[kissoftalons]

The question is as follows:

You are given two flasks of equal volume, one containing CO at 2 atm and 25 C and the other containing CO2 at 1 atm and 25 C.
a) compare average kinetic energy of the molecules in the 2 flasks
b) compare average speed of the molecules in the two flasks
c) compare number of molecules in the 2 flasks

For a and b. I wanted to check my answer. My reasoning was the since the CO has two as much pressure exerted its particles would be more tightly packed and its kinetic energy would decrease, so the CO would have less average kinetic energy than the CO2 (with only 1 atm of pressure exerted).

The speed of the molecules in the CO would also be slower (more pressure)

Is this right? or do i have this completely backwards?

For c) I'm not very sure if the CO would have twice as many molecules...since it occupies the same volume as the CO2 but its got twice as much pressure on it...

[Donaldson Tan]

You are given two flasks of equal volume, one containing CO at 2 atm and 25 C and the other containing CO2 at 1 atm and 25 C.
a) compare average kinetic energy of the molecules in the 2 flasks
b) compare average speed of the molecules in the two flasks
c) compare number of molecules in the 2 flasks

pressure is due to collision of the particles on the walls. since pressure is directly proportional to concentration at fixed temperature, then the second flask (25C, 2atm) has twice as much particles as the first flask (25C, 1atm).

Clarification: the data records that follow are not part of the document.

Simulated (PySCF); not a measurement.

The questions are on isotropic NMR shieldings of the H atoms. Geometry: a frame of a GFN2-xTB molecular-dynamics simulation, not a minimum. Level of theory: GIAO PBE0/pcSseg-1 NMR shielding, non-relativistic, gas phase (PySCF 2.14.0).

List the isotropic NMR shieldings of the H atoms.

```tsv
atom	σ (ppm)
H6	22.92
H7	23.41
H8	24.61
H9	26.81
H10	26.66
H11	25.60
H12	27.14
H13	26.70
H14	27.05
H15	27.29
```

kinetic energy of the particle is dependent on temperature. since both flasks are of the same temperature, then the particles in both flask exhibit the same kinetic energy. since they exhibit the same average kinetic energy, then they have the average speed. however, the the second flask will have a smaller mean free path.

[Yggdrasil]

since they exhibit the same average kinetic energy, then they have the average speed.

This is only true if the molecules have the same mass [edit: used to say speed].  Since CO is less massive than CO₂, the CO molecules must have a higher average speed than the CO₂ to have the same average kinetic energy.

[Donaldson Tan]

Since CO is less massive than CO₂, the CO molecules must have a higher average speed than the CO₂ to have the same average kinetic energy.

oh.. one is CO and the other CO2? LOL. I thought both flasks contain CO2.

Yggdrasil is right  :thmbup:

[kissoftalons]

Is kinetic energy solely dependent on temperature? My thinking was that the CO with twice as much pressure on it in the same given volume...would have particles that were moving much quicker..and colliding with each other more often. Would this not create more kinetic energy?

[paperclip]

Well for speed: how about 1.4 km per second. That's around the mean speed of helium at 20 degrees celcius. That's about 2250 miles per hour. Gases do indeed speed about. I hope my statistics are correct, seems to be done by Maxwell and Boltzmann.

[Borek]

Is kinetic energy solely dependent on temperature?

If I recall correctly... mean kinetic energy of gas particle is kT/2 - where k is a Boltzman constant (k=R/N - gas constant/Avogadro number), T is absolute tempearture. So kinetic energy depends ONLY on temperature.

Note that to get higher pressure in smaller volume you don't have to change kinetic energy of particles - if volume is smaller, distance between particles is smaller and they collide with the flask walls more often. That's where the higher pressure comes from.

[sdekivit]

kinetic energy = 1/2 * m * <v>^2 = 3kT/2 (recall that molecules move in 3 dimensions. Acoording to the equipartition theorem the average energy of each individual degree of freedom is kT/2 per particle. Thus in 3 dimensions the mean energy is given by 3kT/2.)

[Borek]

3kT/2

Thanks, my mistake. I have spent last 20 years forgetting details

[kissoftalons]

Would the two flasks have the same amount of molecules? Because if the CO particles are moving faster...to create the same amount of kinetic energy, wouldn't that mean that there are the same amount of particles compared to CO2.

For example. If there were more molecules of CO than CO2, couldn't the particles move at the same rate as those in CO2 to obtain the same kinetic energy?

Does this make sense!?

[Donaldson Tan]

from the perfect gas equation, P = (n/V)RT

in both flasks, the volume of the system & temperature  is the same.

this only means n_CO is twice of n_CO2

[Yggdrasil]

Would the two flasks have the same amount of molecules? Because if the CO particles are moving faster...to create the same amount of kinetic energy, wouldn't that mean that there are the same amount of particles compared to CO2.

For example. If there were more molecules of CO than CO2, couldn't the particles move at the same rate as those in CO2 to obtain the same kinetic energy?

Does this make sense!?

Temperature is proportional to the average kinetic energy of the molecules, not the total kinetic energy of the molecules.  So, having twice as many molecules would not double the temperature.  Although the total kinetic energy of the system doubles, the average kinetic energy of the system would remain the same.